When football tattoos go wrong – a warning to Arsenal striker Lukas Podolski
Lukas Podolski is so enamoured with his new home at the Emirates that he is already talking about getting the club's crest as a tattoo to go along with a similar ink he has of boyhood team Cologne. However, the German international should be warned, football fans and tattoos don't always make for happy endings.
By Telegraph Sport
11:36AM BST 21 Sep 2012

The excitement of a transfer window can do strange things to a fan. The thrilling prospect of big money signings, international stars rumoured to be joining, Sky Sports Jim White shouting from your television. It can lead to bad decisions. Very bad, in the case of Manchester City fan Chris Atkinson. The 25-year-old, back in 2009, was so convinced that Brazilian star Kaka was jointing the club that he committed the World Cup winner's name to his chest. He didn't sign, of course, opting to stay with AC Milan.

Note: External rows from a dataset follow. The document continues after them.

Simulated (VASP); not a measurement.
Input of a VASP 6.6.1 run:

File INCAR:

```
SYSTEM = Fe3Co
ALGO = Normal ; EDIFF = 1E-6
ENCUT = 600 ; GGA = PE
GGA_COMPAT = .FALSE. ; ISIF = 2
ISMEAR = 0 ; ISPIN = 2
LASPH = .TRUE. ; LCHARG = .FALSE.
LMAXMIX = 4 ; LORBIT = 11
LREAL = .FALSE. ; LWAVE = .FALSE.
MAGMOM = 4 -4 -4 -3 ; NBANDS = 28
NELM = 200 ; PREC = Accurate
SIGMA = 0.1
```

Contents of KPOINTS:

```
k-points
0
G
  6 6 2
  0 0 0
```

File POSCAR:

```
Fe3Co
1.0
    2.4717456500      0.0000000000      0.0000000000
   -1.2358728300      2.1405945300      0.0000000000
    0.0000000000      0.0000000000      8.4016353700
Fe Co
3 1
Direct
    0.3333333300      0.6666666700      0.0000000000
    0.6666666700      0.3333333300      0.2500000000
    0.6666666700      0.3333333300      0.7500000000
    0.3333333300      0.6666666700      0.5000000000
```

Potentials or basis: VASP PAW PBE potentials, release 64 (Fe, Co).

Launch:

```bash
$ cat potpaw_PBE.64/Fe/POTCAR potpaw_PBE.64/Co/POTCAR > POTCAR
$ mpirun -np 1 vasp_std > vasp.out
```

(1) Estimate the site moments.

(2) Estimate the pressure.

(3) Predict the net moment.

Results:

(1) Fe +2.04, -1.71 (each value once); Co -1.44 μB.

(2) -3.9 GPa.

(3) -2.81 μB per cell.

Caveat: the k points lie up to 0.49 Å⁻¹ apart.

The name Robert Nesbitt might not mean anything to you. But your memory might be jogged when you're told that Robert was the man who famously got a thigh-sized tattoo of then Newcastle United striker Andy Cole drawn on his, well, thigh. The ink was barely dry before Cole had signed a deal to join rivals Manchester United. Which hurt more, he has never said.

Earlier this year one particularly 'passionate' Sheffield Wednesday fan paid his club the tribute of having a picture of the club's crest tattooed on to his back. Proudly showing off his artwork on his Facebook page to other Wednesday fans at first his loyalty was applauded ... until one eagle-eyed Owl spotted a problem. The legend that proclaimed the club's date of establishment was out by a decade, 1877 when it should have read 1867. Sympathy was limited on his very public embarrassment ...

Podolski would do well to have a word with Arsenal fan Mark Brewer should he decide to have a club crest on his body. Clubs change badges from time to time. And having a retro design may even boost your rabid fan status. But Brewer's design is not just out of date now, it's back to front. After he had the old version of Arsenal's badge pasted on his arm, the club changed crest and with it flipped the direction of the gun. It still looks right looking in a mirror though, eh?

You can have too much of a good thing. And you can certainly have too much of a bad thing. And for this Leeds United and England fan, walking in to a pre-match pub that stipulates 'no colours' is no longer an option. Words don't do it justice ...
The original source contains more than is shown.